Tuesday, October 2, 2018

Winston Churchill: An "Eighteenth Century Statesman"


I am very excited about a new addition to my Winston Churchill collection:  A letter from Attorney General Francis Biddle to gossip columnist Walter Winchell.  The premise put forward here is interesting, and it is likely to attract arguments from Churchill supporters and critics—although I think the eighteenth-century reference is a bit harsh.

Biddle was an interesting figure in his own right.  The scion one of Philadelphia’s most prominent families, he embodied a commitment to public service throughout his career. In fact, his obituary in the New York Times in 1968 had “Noblesse Oblige” as a subhead.  Biddle was Oliver Wendell Holmes’s secretary, head of the FDR’s National Labor Relations Board, U.S. Circuit Court judge, attorney general during World War II, and one of the judges at the Nuremberg Trials.  He also served in various prominent non-government positions.

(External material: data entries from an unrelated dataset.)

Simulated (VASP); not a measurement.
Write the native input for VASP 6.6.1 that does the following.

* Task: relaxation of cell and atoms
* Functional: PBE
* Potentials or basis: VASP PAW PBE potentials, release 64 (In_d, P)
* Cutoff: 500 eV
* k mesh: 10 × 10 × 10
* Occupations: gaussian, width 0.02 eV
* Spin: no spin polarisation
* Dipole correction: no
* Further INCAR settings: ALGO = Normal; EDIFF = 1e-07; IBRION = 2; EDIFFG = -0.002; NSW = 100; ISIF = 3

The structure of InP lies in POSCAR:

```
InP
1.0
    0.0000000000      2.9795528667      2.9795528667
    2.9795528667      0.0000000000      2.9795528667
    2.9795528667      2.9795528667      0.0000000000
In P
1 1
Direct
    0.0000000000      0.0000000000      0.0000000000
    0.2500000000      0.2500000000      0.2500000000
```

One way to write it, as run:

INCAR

Biddle’s wife, Katherine Garrison Chapin, was a noted poet and was equally interesting.  Her work “Plain-Chant for America,” a paean to democracy, was performed by several orchestras with musical accompaniment.  She also wrote about Sojourner Truth and Charles Lindbergh among other subjects.

Walter Winchell was a one-time popular columnist specializing in sensationalism.  He also became known for his staccato radio performances highlighting the salacious news of the day.  An early anti-Nazi crusader and an FDR admirer, he later turned to promoting Joe McCarthy and his anti-communist attacks.